Add the water chestnuts and pulse to chop, but not too finely – these will add a nice crunchy texture. Add the soy sauce, oyster sauce, sake, sesame oil and a pinch of salt, and whizz again.
Tip the ingredients into a bowl and add the minced pork or chicken. Mix by hand until well combined. Chill until ready to use.
Have a pot of water to hand. Sprinkle the cornflour onto a plate. To assemble the gyoza, hold the dumpling skin in the palm of one hand and put a heaped teaspoon of the filling onto the centre of the skin.
Dip your finger in the water and wipe around the edge of the skin – this will moisten it and help the edges stick together.

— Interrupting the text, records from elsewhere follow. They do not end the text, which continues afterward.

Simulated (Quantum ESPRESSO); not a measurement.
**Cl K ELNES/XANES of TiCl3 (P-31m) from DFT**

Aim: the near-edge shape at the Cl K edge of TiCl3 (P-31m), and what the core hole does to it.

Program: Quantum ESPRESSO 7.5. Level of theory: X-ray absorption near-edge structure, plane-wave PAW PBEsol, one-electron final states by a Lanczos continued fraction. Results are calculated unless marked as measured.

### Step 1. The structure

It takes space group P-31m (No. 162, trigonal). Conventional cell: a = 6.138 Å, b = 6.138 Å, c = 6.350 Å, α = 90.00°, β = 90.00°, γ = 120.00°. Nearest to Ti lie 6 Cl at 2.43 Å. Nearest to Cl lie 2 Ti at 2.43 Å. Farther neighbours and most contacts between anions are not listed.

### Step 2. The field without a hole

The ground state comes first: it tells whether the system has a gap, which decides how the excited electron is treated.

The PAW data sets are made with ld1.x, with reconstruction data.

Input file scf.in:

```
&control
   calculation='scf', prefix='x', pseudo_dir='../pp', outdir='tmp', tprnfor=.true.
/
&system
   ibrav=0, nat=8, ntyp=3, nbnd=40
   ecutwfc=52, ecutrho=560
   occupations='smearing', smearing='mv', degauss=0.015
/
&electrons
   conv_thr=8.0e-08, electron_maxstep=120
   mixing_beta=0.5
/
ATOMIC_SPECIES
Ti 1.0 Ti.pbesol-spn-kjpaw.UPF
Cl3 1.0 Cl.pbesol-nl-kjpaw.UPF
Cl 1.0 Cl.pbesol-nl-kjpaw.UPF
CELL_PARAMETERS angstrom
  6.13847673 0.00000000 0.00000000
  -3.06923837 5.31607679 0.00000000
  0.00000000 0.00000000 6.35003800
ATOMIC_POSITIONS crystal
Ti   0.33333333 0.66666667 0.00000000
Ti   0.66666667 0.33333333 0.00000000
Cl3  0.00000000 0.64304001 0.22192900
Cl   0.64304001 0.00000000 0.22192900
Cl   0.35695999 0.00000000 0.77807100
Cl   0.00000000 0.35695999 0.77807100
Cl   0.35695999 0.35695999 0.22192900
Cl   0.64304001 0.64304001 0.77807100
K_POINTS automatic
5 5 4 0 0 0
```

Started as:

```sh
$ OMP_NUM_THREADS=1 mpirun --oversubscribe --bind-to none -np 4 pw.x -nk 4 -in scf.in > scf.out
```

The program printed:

Bring the edges of the skin together. Pinch pleats along one side, then press each pleat against the opposite flat side of the skin. With each pinch make sure that you are sealing the parcel and keeping the filling in the centre. Put each gyoza onto the plate dusted with cornflour. Can be covered with cling film and chilled for up to 8 hrs.
Cook the gyoza in batches. Heat a non-stick frying pan with 1 tbsp vegetable oil. Brush off any excess cornflour from the bases of the dumplings. Fry the gyoza on one side only – don’t turn them over, you just want one crispy side. They should be golden brown after about 2 mins.
Add a good splash of water to the pan and cover with a steaming lid or a large sheet of foil with a few holes poked in the top. Cook over a medium heat for 3-5 mins until the water has evaporated and the gyoza filling is cooked through. Set aside while you cook the rest.
Mix all the dipping sauce ingredients and serve alongside the dumplings in dipping bowls. You can serve with both or just one dipping sauce.